Big money is killing baseball

I love baseball. I loved playing it as a kid and watching my own kids play it today. I love the escape of a ballpark.

To me, baseball is America.

I love the game.

I hate what the players are thinking of doing to it.

They’re talking strike again.

It would be the ninth “work” stoppage since 1972. In that sense, a strike wouldn’t be shocking. But it should be. Million-dollar ballplayers striking for more money has to rank among the greedier tantrums of our time.

There may well have been an era when players had reason to consider a job action, like in 1961, when superstar Roger Maris earned only $42,500 during the same season he broke Babe Ruth’s record. But he didn’t whine about it. It was more about the game then than the money.

Actually, I was wrong a moment ago when I used the phrase “million-dollar ballplayers.” That was an underestimate. The average salary this year is $2.4 million. Then there are the superstars. Over 10 years, Alex Rodriguez of the Texas Rangers will get a quarter-billion dollars that’s the annual budget of a medium-size city.

This leads to great inequality between teams. Boston’s top three players Manny Ramirez ($15.4 million), Pedro Martinez ($14 million) and Nomar Garciaparra ($9 million) make more combined this year than the entire rosters of the Tampa Bay Devil Rays, the Oakland Athletics and the Montreal Expos.

The whole idea of a union seems odd for people making multimillion dollar paychecks. It’s one thing for union leaders to demand more money for underpaid janitors, quite another when someone like Tony Clark of the Boston Red Sox joins the players’ negotiating committee. I guess he’s upset that he only makes $5 million a year.

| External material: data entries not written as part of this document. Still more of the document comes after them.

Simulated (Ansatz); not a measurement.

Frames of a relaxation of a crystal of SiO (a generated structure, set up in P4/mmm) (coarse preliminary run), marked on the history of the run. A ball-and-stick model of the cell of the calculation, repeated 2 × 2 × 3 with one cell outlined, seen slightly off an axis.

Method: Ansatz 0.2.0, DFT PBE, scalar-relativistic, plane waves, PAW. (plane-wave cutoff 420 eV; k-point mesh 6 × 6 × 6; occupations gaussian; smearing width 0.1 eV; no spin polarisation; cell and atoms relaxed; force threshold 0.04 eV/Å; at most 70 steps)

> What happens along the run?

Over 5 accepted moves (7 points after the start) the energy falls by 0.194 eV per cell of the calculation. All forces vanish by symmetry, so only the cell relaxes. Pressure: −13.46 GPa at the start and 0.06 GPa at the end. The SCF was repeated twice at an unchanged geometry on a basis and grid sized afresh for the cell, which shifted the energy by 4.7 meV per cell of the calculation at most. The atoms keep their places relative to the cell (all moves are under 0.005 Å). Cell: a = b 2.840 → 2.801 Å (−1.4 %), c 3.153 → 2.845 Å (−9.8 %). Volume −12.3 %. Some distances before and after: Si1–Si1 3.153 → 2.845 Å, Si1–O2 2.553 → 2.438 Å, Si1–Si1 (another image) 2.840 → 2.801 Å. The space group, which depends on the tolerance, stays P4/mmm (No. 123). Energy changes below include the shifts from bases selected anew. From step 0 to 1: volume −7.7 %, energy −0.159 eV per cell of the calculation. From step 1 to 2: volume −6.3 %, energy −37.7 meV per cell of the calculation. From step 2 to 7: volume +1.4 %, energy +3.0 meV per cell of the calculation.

Then there’s Doug Glanville of the Philadelphia Phillies, who warned that baseball owners should prepare for the worst. Doug makes $4 million. You can see why he’s resentful.

Cleveland pitcher Paul Shuey was also beating the war drums on behalf of downtrodden players, and why wouldn’t he, with a measly pay of $3.2 million.

Meanwhile, Minnesota’s Denny Hocking said the owners had better meet players’ demands. Denny makes a paltry $1.1 million.

Frankly, Denny should be glad to have a job since there was talk last year of decommissioning his team. The reason is that baseball is losing money, and some think it’s time to shut down less successful franchises. But like most players, Denny Hocking cares only about getting his, not whether fat salaries are dragging down the system.

If players read newspapers, they’d see a now familiar statistic: Last year, says the commissioner, baseball’s 30 teams had a collective deficit of $232 million. Some say it’s less. But the overall balance sheet is clearly being stretched, in large part by bloated salaries.

Players will tell you a strike is about many complicated issues. Instead of demanding more money, they say they want to keep “the status quo.” But that phrase “status quo” translates to such things as no salary cap. Trust me, money is one of the issues.

Perhaps players haven’t glanced at the bleachers the last few years, but if they did, they’d notice a lot of empty seats. Average attendance at games has dropped from 35,000 in 1994 to 28,000 today. If that rate continues, baseball will be unsustainable in 20 years.

But players don’t think that’s their problem. In a way, it’s typical. Unions tend to assume there’s always enough money out there. It has led some to squeeze the companies they depend on right out of business. I worry that baseball players are on the same track.

A few nights ago, I was watching the annual Home Run Derby. It showcases the best of players in more ways than one. The game’s big guns, most on opposing teams, sit side by side on the grass, cheering each other on. They seem to be good guys who love their sport. It gets you thinking.

Wouldn’t it be nice if one had the guts to stand up to strike talk, say that it’s bad for baseball, and an absurd stand for multimillionaires? But none has.

I’m the first to admit the owners aren’t innocent either. Far from it. They’ve been paying these salaries, and trying to line their own pockets. But in my eyes, the act of $5 million players going on strike remains the ultimate tantrum.

I said at the beginning of this column that to me, baseball is America.

And now I’m thinking of Enron. And WorldCom. And the way super-rich leaders have been grabbing unethically for still more money.

I didn’t mean it that way, but I suppose I’m right; baseball is like America, after all.